Hi,
Lately we’ve been puzzled by the nodeinfo returned for AMD 63xx based platforms so I
checked out libvirt from Git and checked out the testcases in test/nodeinfodata.
Currently you have 3 AMD test cases there :
linux-x86_64-test3 :
AMD 6172 2.1 GHz (MCM, 12 cores per package/socket, 2 numa nodes per package/socket, 1
thread/core)
4 Sockets, 8 NUMA nodes, 48 CPU cores total.
linux-x86_64-test7 :
AMD 6174 2.2 GHz (MCM, 12 cores per package/socket, 2 numa nodes per package/socket, 1
thread/core)
2 Sockets, 4 NUMA nodes, 24 CPU cores total.
linux-x86_64-test8 :
AMD 6282 SE 2.6 GHz (MCM, 8 CU(core) per package/socket, 2 numa nodes per package/socket,
2 threads/CU(core))
4 Sockets, 8 NUMA nodes, 64 CPU cores total.
However, the “expected” output from each of these are wrong I believe :
% ~/libvirt/tests/nodeinfodata$ cat linux-x86_64-test{3,7,8}.expected
CPUs: 48/48, MHz: 2100, Nodes: 8, Sockets: 1, Cores: 6, Threads: 1
CPUs: 24/24, MHz: 2200, Nodes: 1, Sockets: 1, Cores: 24, Threads: 1
CPUs: 64/64, MHz: 2593, Nodes: 1, Sockets: 1, Cores: 64, Threads: 1
In my opinion it should have been :
CPUs: 48/48, MHz: 2100, Nodes: 8, Sockets: 4, Cores: 12, Threads: 1
CPUs: 24/24, MHz: 2200, Nodes: 4, Sockets: 2, Cores: 12, Threads: 1
CPUs: 64/64, MHz: 2593, Nodes: 8, Sockets: 4, Cores: 8, Threads: 2
Atleast that’s more in line with what tools like “lscpu” and “lstopo” would report.

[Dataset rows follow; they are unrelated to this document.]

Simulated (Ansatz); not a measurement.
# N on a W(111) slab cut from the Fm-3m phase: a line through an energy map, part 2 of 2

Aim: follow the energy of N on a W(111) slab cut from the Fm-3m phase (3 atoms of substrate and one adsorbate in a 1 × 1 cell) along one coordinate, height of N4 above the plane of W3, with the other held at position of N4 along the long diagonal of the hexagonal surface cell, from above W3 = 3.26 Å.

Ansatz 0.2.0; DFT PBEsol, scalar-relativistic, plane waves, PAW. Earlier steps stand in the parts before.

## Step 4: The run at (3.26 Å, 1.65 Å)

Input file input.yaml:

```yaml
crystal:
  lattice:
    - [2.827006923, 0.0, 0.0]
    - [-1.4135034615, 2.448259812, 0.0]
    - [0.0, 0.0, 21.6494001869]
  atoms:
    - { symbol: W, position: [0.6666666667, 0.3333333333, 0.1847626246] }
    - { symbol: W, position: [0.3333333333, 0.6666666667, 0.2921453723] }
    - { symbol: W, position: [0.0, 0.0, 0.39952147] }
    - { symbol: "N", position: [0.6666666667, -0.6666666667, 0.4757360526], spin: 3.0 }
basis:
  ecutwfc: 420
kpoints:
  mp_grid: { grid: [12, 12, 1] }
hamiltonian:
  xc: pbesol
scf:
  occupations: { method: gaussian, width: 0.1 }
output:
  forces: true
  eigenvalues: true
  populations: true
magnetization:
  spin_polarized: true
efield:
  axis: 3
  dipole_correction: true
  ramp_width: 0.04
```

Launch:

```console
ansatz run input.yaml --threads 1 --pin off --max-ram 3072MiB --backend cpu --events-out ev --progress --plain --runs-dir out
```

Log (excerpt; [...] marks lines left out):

For example, I have a dual-socket AMD 6376 based system. lscpu reports :
$ lscpu
Architecture: x86_64
CPU op-mode(s): 32-bit, 64-bit
Byte Order: Little Endian
CPU(s): 32
On-line CPU(s) list: 0-31
Thread(s) per core: 2
Core(s) per socket: 8
Socket(s): 2
NUMA node(s): 4
Vendor ID: AuthenticAMD
CPU family: 21
Model: 2
Stepping: 0
CPU MHz: 2299.820
BogoMIPS: 4600.03
Virtualization: AMD-V
L1d cache: 16K
L1i cache: 64K
L2 cache: 2048K
L3 cache: 6144K
NUMA node0 CPU(s): 0-7
NUMA node1 CPU(s): 8-15
NUMA node2 CPU(s): 16-23
NUMA node3 CPU(s): 24-31
virsh nodeinfo however :
CPU model: x86_64
CPU(s): 32
CPU frequency: 2299 MHz
CPU socket(s): 1
Core(s) per socket: 32
Thread(s) per core: 1
NUMA cell(s): 1
Memory size: 49448656 KiB
Looking more closely at the code in src/nodeinfo.c:linuxNodeInfoCPUPopulate() I believe it
makes some false assumptions.
When iterating over the NUMA nodes, it expects that NUMA nodes can contain more than one
socket, whereas on AMD systems atleast it’s the other way around (Sockets can contain more
than 1 socket). Hence, the topology check at the end goes all wrong and libvirt uses just
a flat topology :
if ((nodeinfo->nodes *
nodeinfo->sockets *
nodeinfo->cores *
nodeinfo->threads) != (nodeinfo->cpus + offline)) {
nodeinfo->nodes = 1;
nodeinfo->sockets = 1;
nodeinfo->cores = nodeinfo->cpus + offline;
nodeinfo->threads = 1;
}
If instead the “fallback” mechanism is used, which iterates over
/sys/devices/system/cpu/cpu%d and finds sockets/cores/threads is used, *and* you leave
nodeinfo->nodes out of the equation then it all makes sense. Iterating over entries in
/sys/devices/system/node/node%d would then only be used to find nodeinfo->nodes.
I have limited insight into how this would work on say an S390 system, so if my
assumptions here are completely wrong please do tell :)
Cheers,
--
Steffen Persvold
Chief Architect NumaChip, Numascale AS
Tel: +47 23 16 71 88 Fax: +47 23 16 71 80 Skype: spersvold